Clouds play an important role with respect to global climate change by affecting how Earth interacts with sunlight and heat radiation. At the height of around one kilometer, stratocumulus clouds are the most common cloud type, forming carpets in the sky, covering about 20% of Earth’s surface.

These clouds will now be investigated by an interdisciplinary research team from the Max Planck Institute for Dynamics and Self-Organization (Göttingen, Germany), the University of Gothenburg (Sweden), Delft University of Technology (Netherlands) and the Freie Universität Berlin (Germany). The team has been granted 13.7 million euros by the European Research Council (ERC) over the next six years. The goal of this ERC Synergy project TurPhyCloud – The role or Turbulence in the Physics of Clouds – is to reduce the uncertainty of weather and climate predictions by understanding the physics of stratocumulus clouds.

Turbulent processes at the stratocumulus cloud top affect their entire evolution, right down to precipitation. During the coming six years, the researchers will assess these processes using the well-established CloudKite observatory developed at MPI-DS. The observatory employs a stationary balloon that lifts state of the art instruments weighing 120 kg two kilometers high into the sky, allowing precise measurements of cloud parameters with unprecedented spatial resolution.

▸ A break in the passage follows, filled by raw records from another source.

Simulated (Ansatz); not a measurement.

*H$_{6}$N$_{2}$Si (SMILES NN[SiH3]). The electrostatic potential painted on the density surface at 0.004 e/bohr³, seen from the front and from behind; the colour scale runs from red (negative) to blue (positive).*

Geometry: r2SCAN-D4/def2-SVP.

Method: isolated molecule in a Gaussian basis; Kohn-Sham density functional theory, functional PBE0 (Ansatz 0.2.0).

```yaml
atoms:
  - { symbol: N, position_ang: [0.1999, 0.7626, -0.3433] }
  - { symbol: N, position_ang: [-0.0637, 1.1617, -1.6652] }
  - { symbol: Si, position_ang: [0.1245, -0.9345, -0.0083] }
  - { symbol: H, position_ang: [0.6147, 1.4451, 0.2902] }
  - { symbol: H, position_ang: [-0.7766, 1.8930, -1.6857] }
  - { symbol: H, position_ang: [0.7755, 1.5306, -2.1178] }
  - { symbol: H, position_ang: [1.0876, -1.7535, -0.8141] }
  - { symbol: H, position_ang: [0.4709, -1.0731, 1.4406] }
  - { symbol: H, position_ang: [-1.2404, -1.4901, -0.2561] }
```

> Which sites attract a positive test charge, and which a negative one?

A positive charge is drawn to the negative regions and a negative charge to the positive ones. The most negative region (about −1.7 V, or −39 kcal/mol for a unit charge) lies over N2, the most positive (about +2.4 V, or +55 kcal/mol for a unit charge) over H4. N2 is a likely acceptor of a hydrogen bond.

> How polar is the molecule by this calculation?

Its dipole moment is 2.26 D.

“In particular, we are interested in the upper part of the cloud which is mostly affected by radiation from the sun as well as evaporation and where physical dynamics are only understood to some extend”, explains Eberhard Bodenschatz, director at MPI-DS and coordinator of TurPhyCloud. In addition, a fleet of research drones from TU Delft will be used for continuous measurements of wind, temperature, humidity, and pressure in and around the clouds.

The researchers will gather atmospheric data from local stratocumulus clouds in the Baltic Sea. Using these field measurements, they will develop models for turbulent processes in stratocumulus clouds, which will be validated by further measurements. By combining numerical approaches and model calculations, the team aims to create a simulation tool that can be incorporated in current weather and climate models.

“One of the greatest challenges in climate science is predicting the behavior of clouds, which have a major impact on the rate of global warming,” summarizes Bodenschatz. “I’m convinced that understanding the physics of stratocumulus clouds will make it possible to improve current weather and climate models.”

 

About the ERC Synergy Grant

The Synergy Grant awarded by the European Research Council is given annually to interdisciplinary teams of 2-4 research groups who work together on complex questions that cannot be solved by a single team. The project must demonstrate high research quality as well as synergy effects making collaboration between the researchers essential. The grant is open to all fields of research and provided for six years with a maximum funding volume of 14 million euros.

In 2025, more than 700 proposals for ERC synergy grants have been submitted out of which 48 received funding.